Smithfield Foods and Premium Standard Farms Charged with Illegal Premerger Coordination
Companies Required to Pay $900,000 Civil Penalty
WASHINGTON – The Department of Justice today announced a settlement with Smithfield Foods Inc. and Premium Standard Farms LLC that requires the companies to pay a total of $900,000 in civil penalties for violating premerger waiting period requirements.
The Department’s Antitrust Division today filed a civil antitrust lawsuit in U.S. District Court for the District of Columbia, along with the proposed settlement that, if approved by the court, would resolve the lawsuit.
According to the complaint, after Smithfield and Premium Standard announced their proposed merger in September 2006, Smithfield exercised operational control over a significant segment of Premium Standard’s business without observing the premerger waiting period requirement in violation of federal antitrust law. Such conduct, commonly known as "gun jumping" violates the Hart-Scott-Rodino (HSR) Act of 1976.
After entering into the merger agreement, Premium Standard stopped exercising its independent business judgment with respect to hog procurement. Instead, Premium Standard sought Smithfield’s consent for all of the hog procurement contracts that arose during the waiting period, providing Smithfield with the contract terms, including price, quantity and duration. The hog procurement contracts were necessary to Premium Standard’s ongoing business and were entered into in the ordinary course. Requiring a buyer’s approval of the seller’s ordinary course contracts can prematurely transfer operational control, violating premerger notification requirements, the Department said.
"Merging companies must remain independent in their ordinary business operations, including purchasing decisions, until the end of the premerger waiting period," said Christine Varney, Assistant Attorney General in charge of the Department’s Antitrust Division. "Observing the waiting period ensures that the marketplace remains competitive which ultimately benefits consumers."
The HSR Act requires companies planning mergers or acquisitions that meet certain threshold requirements to file premerger notifications with the Department of Justice and Federal Trade Commission. The Act gives the federal antitrust agencies an opportunity before the parties merge to investigate the proposed transactions and determine whether they would violate the antitrust laws. When the HSR Act applies, it requires that companies observe a waiting period before the acquisition occurs. A purpose of the waiting period is to preserve the companies as independent companies in case the proposed merger or acquisition is blocked so that the competition that the antitrust laws protect does not suffer.
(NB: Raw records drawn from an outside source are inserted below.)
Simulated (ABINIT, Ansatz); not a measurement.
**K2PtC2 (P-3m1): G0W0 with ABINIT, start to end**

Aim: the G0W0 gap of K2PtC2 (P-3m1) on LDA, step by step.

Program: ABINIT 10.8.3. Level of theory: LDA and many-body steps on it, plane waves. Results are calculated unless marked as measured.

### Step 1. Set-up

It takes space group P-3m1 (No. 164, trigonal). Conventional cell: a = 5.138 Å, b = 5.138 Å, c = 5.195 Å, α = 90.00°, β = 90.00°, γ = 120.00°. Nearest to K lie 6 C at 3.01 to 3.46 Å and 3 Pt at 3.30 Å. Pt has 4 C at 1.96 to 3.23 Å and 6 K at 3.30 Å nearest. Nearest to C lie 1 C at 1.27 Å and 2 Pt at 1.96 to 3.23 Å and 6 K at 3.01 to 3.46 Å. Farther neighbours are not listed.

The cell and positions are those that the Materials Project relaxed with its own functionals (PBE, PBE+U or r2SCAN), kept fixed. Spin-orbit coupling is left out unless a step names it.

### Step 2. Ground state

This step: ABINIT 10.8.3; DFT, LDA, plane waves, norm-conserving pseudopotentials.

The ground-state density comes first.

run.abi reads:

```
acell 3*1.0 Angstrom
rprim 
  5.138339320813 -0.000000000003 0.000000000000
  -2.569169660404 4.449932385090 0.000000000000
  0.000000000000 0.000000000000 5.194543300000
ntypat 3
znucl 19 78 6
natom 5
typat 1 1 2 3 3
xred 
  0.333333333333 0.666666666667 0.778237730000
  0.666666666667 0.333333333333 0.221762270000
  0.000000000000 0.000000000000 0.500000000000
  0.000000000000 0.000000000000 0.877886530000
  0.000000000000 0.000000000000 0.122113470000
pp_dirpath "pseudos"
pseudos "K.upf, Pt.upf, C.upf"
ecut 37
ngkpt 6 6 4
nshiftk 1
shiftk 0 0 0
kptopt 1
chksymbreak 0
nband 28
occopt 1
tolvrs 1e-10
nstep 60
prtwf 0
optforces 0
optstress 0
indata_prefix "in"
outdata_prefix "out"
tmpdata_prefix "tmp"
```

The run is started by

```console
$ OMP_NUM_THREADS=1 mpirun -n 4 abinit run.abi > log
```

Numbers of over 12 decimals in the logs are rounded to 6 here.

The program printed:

Federal courts can assess civil penalties for premerger notification or waiting period violations under the HSR Act in lawsuits brought by the Department of Justice. During the time period relevant to this case, the maximum civil penalty for a party in violation of the HSR Act is $11,000 for each day it is in violation. The Department’s complaint does not challenge the underlying merger, which the companies announced they had closed on May 7, 2007.
Smithfield is headquartered in Smithfield, Va. Premium Standard, now a subsidiary of Smithfield, maintains its principal offices in Princeton, Mo.